Fundraisers visiting the old Roath Library site on Newport Road

A DANCE charity is fundraising to help turn the disused Roath Library into a fully accessible rehearsal studio and give dancers with disabilities the chance to take centre stage.

Rubicon Dance, based in Adamsdown, are asking for any old coins in the back of your pockets or drawers – including spare currency from holidays – which will all count towards the goal of £100.

This month, the charity is holding a Forgotten Coin Fundraiser for its move into the old Roath Library on Newport Road, which shut down in November 2014. So far, it has received 2.5kg in change out of the target weight of 5kg, meaning around £50 has been raised.

Around 1,500 to 2,000 students attend classes at Rubicon’s Adamsdown studios.

Centre co-ordinator Adam Lloyd-Binding said: “We don’t have a lot of space now to do anything new and so we realise there is a high demand for dance in Cardiff, as the current disability classes that we run are completely full.”

The £100 target is the latest fund-raising effort from the charity which is trying to raise around £2m to renovate the historic Roath Library building.

Rubicon hopes the majority of the £2m target will come from applications to trusts, lotteries and foundations.

Mr Lloyd-Binding said: “We need to fit dance floors, the mirrors, re-wiring, re-plumbing. We need to address it with care.

“Dance classes at the school are not a competition. It’s more about the community sharing and sharing your best practices in front of your friends and family.”

The new rehearsal space will be fully accessible for people with disabilities, learning disabilities and those who require wheelchair access. It will also be suitable for those with or without carers.

Mr Lloyd-Binding added: “Dance is beneficial for everyone: It ticks a lot of boxes. It’s not one skill to do one thing, it’s a stepping stone to lots of others.”

The charity was founded 40 years ago in 1976 as an organisation that encourages people of all backgrounds to get involved with dance.
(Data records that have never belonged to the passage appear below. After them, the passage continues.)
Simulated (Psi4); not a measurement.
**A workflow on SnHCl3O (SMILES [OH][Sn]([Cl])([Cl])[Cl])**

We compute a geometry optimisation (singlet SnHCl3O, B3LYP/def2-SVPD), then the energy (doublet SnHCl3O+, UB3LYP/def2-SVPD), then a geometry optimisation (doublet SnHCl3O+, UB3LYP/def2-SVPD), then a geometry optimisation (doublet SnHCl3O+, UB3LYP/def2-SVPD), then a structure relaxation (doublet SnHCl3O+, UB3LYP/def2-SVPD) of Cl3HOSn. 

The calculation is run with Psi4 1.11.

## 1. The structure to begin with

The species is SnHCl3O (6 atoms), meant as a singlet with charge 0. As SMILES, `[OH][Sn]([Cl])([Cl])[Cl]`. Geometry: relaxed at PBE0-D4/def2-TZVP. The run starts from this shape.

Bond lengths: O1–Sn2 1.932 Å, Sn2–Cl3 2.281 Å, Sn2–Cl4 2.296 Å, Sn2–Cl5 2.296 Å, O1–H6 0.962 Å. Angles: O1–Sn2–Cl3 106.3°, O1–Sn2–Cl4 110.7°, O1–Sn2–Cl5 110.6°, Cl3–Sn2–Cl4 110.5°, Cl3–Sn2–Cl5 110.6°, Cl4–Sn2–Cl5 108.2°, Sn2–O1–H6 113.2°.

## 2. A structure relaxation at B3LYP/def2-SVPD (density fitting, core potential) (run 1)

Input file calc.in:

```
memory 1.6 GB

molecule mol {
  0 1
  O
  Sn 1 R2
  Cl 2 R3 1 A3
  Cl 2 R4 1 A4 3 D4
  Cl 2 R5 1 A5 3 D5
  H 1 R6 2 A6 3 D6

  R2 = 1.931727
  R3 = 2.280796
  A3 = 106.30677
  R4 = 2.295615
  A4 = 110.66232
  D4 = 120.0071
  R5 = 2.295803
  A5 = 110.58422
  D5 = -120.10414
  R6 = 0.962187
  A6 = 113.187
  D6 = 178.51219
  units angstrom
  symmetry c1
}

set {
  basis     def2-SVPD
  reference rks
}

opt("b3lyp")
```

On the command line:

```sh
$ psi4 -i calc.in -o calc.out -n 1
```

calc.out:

Labour councillor for Adamsdown, Owen Llewellyn Jones, said: “This move will not only help preserve a beautiful and much loved building for the community but will give residents a world class dance facility right next door to No Fit State Circus, transforming that corner into a performance hub.”

Previous alumni of the school have gone on to dance for Kylie Minogue, Alexandra Burke and the touring production Wicked. Another is about to tour alongside BBC Strictly’s AJ Pritchard as a backup dancer on his upcoming UK tour.